On Tue, Apr 12, 2016 at 11:14:39AM +0300, Tero Kristo wrote:
> Hi,
> 
> This RFC patch attempts to implement support for specifying cache
> shareability setting via kernel cmdline. This is required at least
> for TI keystone2 generation SoCs, where DMA masters are snooping on
> the cache maintenance messages to maintain coherency. Currently we
> are carrying an internal hack that modifies the macros via #ifdefs,
> this is obviously bad as the same kernel image can only work with
> keystone2 (or at least might be causing problems with other SoCs.)

The de-facto semantics (which we should codify) for dma-coherent with
ARMv7 is that a device makes accesses which are coherent with Normal,
Inner Shareable, Inner Write-Back, Outer Write-Back.

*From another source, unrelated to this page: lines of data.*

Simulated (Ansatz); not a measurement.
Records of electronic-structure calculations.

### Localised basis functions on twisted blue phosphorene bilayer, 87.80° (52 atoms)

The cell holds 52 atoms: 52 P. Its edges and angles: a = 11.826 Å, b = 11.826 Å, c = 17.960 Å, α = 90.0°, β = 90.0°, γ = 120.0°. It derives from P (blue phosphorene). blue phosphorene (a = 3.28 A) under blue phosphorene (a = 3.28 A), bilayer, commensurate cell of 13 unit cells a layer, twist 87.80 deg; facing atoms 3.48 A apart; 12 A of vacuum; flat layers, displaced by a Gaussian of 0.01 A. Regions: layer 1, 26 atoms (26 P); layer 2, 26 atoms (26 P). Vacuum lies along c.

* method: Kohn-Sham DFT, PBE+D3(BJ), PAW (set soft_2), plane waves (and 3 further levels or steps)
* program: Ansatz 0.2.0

In arch/arm/boot/dts/keystone.dtsi I see that /soc/usb at 2680000 has a
dma-coherent flag. Is that device coherent today with upstream? Or is
that misleading currently?

If the device isn't coherent with that, then dma-coherent isn't strictly
true (and should go), and we need additional properties to correctly
describe this case.

> It would be very much preferred to replace this hardcoded
> implementation with a runtime solution.
> 
> Some obvious holes in this implementation:
> 
> 1) during execution of arch/arm/kernel/head.S, the tweaked MMU shareability
>    settings are not in place. However, I am not too sure how much that
>    matters, as I am not sure what is mapped at this point. Kernel image
>    mapping should not matter at least, as we typically should not be doing
>    any DMA transfers from the kernel image.

Strictly speaking, changing the shareability can result in a loss of
coherency, even if all accesses are made by the same CPU. See
"Mismatched memory attributes" in section A3.5.7 of the ARMv7-AR
Reference Manual (ARM DDI 0406C.c).

It's not just DMA that matters. I believe we may have page tables as
part of the kernel image, for instance, and those need to be accessed
with consistent attributes by the MMU when doing page table walks.

You can avoid issues so long as you have appropriate cache maintenance,
but that's both expensive (all memory previously mapped must be
Clean+Invalidated by VA) and painful (as you can't reliably use any of
said memory until after the maintenance).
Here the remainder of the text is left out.